I’m sure that my  act of resistance led to the inauguration of Joe Biden, and you’re welcome. But it was really only an intellectual exercise, like when I pulled a prank in high school because I reasoned that I should pull a prank in high school. It wasn’t coming from the heart.

Speaking of the heart, now I’m back in Minnesota (for the fourth time, but who’s counting), and it’s time to root for my Minnesota Twins! Fun fact—the Twins have won the World Series exactly twice in my lifetime, in 1987 and 1991. These are both years during which I moved away from Minneapolis just before the World Series.

This go-round, I think I’m staying. But how do I cheer for a team, full-throatedly, when one of its ‘stars’ is, by his own admission, a cheater?It’s not like Carlos Correa is a bench player, easy to ignore. He just signed a contract for $105 MILLION dollars (I hear ya, teachers. Not the point of this piece). And until he leaves here for a GAZILLION dollars, I have to look at him and hope he does well in every game. Or, at the very least, hope he doesn’t suck. Which is different than rooting for him.

But let’s really look at his cheating. He, along with some of his buddies with the Houston Astros (a team I’ve never been a fan of, I’ll have you know), stole signs given by the catcher to the pitcher so that they, the Astros batters, knew what pitch was coming. Were they the first players to ‘steal’ this highly classified information?

No, just like steroids weren’t the first drugs used by ballplayers, and Pete Rose wasn’t the first inveterate gambler to play baseball. And don’t get me started on steroids and gambling keeping people like Barry Bonds and Pete Rose out of the Hall of Fame. It’s called . . . and stay with me on this . . . the Hall of FAME! Not the Hall of Integrity. Was Pete Rose FAMOUS for playing baseball? Yes. Yes he was.

Major league players have been trying for decades to crack the inscrutable code of finger-wagging by catchers. So why were the Astros singled out? I think it’s because of HOW they cheated. Specifically, by banging trash can lids. Seriously? Nobody applauds a criminal who is that obvious! That’s like a bank robber using a musket!

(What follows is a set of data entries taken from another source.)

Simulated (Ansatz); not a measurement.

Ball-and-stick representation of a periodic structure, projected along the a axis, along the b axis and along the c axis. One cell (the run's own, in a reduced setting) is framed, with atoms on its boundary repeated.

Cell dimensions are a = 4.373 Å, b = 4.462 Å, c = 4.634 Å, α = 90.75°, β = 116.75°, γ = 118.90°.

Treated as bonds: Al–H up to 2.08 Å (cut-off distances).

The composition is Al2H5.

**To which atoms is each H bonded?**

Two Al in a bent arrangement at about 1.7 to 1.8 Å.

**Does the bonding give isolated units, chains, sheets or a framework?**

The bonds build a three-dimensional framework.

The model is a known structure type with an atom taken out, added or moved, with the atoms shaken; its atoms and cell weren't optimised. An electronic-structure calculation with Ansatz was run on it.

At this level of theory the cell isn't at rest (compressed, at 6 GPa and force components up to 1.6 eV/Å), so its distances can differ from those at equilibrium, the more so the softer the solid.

Now, I’m all for virtue signaling. Hell, I’ve changed the voice on my Google Home Assistant to a male voice, because it felt wrong to be ordering a woman to do things, even if those things were mostly playing music. But I’ve made peace with Carlos Correa’s cheating, enough to root for the Minnesota Twins again. First of all, thanks to Marvel movies, I believe in the multiverse, and maybe in this timeline, Carlos isn’t even a cheater!

Most importantly, baseball is a team sport. I can enjoy the early Jackson 5 records because they were written, performed, and arranged by a bunch of people other than the one-gloved weirdo. In the same sense, I can root for the Twins because most  of their lineup didn’t cheat. As far as I know. Besides, they’re my home team, you know?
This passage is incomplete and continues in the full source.